Now, let us see what is in store for the Business.
THE OCCUPATIONAL SAFETY, HEALTH AND WORKING CONDITIONS CODE, 2020, defines CORE & NON CORE ACTIVITIES. While, this is welcome, Sec.57 of the Code prohibits engagement of contract labour in CORE AREAS.
NON CORE AREAS, no issues, engagements are permitted.
Definition of Core Areas has been very vague and highly debatable.
"Core activity of an establishment" means any activity for which the establishment is set up and includes any activity which is essential or necessary to such activity”
On close examination of various types of outsourcing like functions like finance, administrations, pay roll, wage administrations, talent acquisitions, marketing, sales , purchase, IT / ITES / BPO sectors etc, these activities do fall under the definition of “Core Activities”. The question is how to face the challenge.
There is a small leverage for arguments to continue to engage contract labour. Following is the extract of the definition of “Contract Labour”.
Sec. 2 (m) "contract labour" means a worker who shall be deemed to be employed in or in connection with the work of an establishment when he is hired in or in connection with such work by or through a contractor, with or without the knowledge of the principal employer and includes inter-State migrant worker but does not include a worker (other than part time employee) who is regularly employed by the contractor for any activity of his establishment and his employment is governed by mutually accepted standards of the conditions of employment (including engagement on permanent basis), and gets periodical increment in the pay, social security coverage and other welfare benefits in accordance with the law for the time being in force in such employment;
But, this is highly arguable, debatable and interpretations can be either way. We can be sure that this will be a major litigation when the Code comes into effect and the Trade Unions or even the Authorities might start questioning and creates conflicts. It is too early to conclude that the employers have gained arising out the proviso.
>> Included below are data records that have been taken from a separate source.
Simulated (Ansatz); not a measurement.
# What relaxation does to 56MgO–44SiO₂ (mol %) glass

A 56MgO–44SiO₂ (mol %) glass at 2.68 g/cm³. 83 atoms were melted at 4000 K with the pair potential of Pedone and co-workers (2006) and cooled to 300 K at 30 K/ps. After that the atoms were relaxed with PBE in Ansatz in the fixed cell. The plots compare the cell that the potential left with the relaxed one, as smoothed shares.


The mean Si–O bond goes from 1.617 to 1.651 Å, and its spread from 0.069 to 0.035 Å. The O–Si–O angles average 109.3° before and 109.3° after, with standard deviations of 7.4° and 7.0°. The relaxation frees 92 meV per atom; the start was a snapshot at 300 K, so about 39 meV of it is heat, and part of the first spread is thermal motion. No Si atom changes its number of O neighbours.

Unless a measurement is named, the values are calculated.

5. Worker Reskilling Fund.
This is a newly introduced Chapter towards creating a Fund. This Fund is aimed at Skilling / Reskilling of workmen who are retrenched. The Funds are generated by contributions by Employers as well as the Government. The intention and purpose of the Code under this provision is good.
Now the Central Government has published Draft Rules and some of the State Governments have also published the Draft Rules.
Under these Draft Rules, it is surprising to see that the Employer is directed to contribute the amount equivalent to 15 days of wages for every completed year of service in cases of retrenchment of a workman. The amount to be credited to Central / State Authority online with details of name and bank details etc of the retrenched worker. In turn, the Authority will remit this amount to the retrenched workmen.
Now, here, where is the reskilling? The Employer has to pay retrenchment compensation under the Code which is a condition precedent at the time of retrenchment and then the Employer has to deposit the amount to the Fund. This is a double payment of retrenchment compensation. The purpose and intention of the Code is totally diluted.
The penalties under all the Codes are very severe for each and every contravention of the provisions. The Minimum Fine starts with Rs. Fifty Thousand and goes up to Rs 4 Lakhs.
The imprisonment starts with Three months and goes up to 3 years.
Under the Code On Wages, any employee who gets the salary delayed or gets less salary or deductions are in excess, the Employee can directly file a complaint before a Magistrate against the Employer. Hence, strict compliances under all the Four Codes is one of the challenge.
Finally, when we scrutinize the positive sides of the Four Codes with the dis-advantages, concerns, threat of increase of litigations, challenging issues, how far one can say it is a Labour Reform with a purpose and intention of “Ease Of Doing Business”??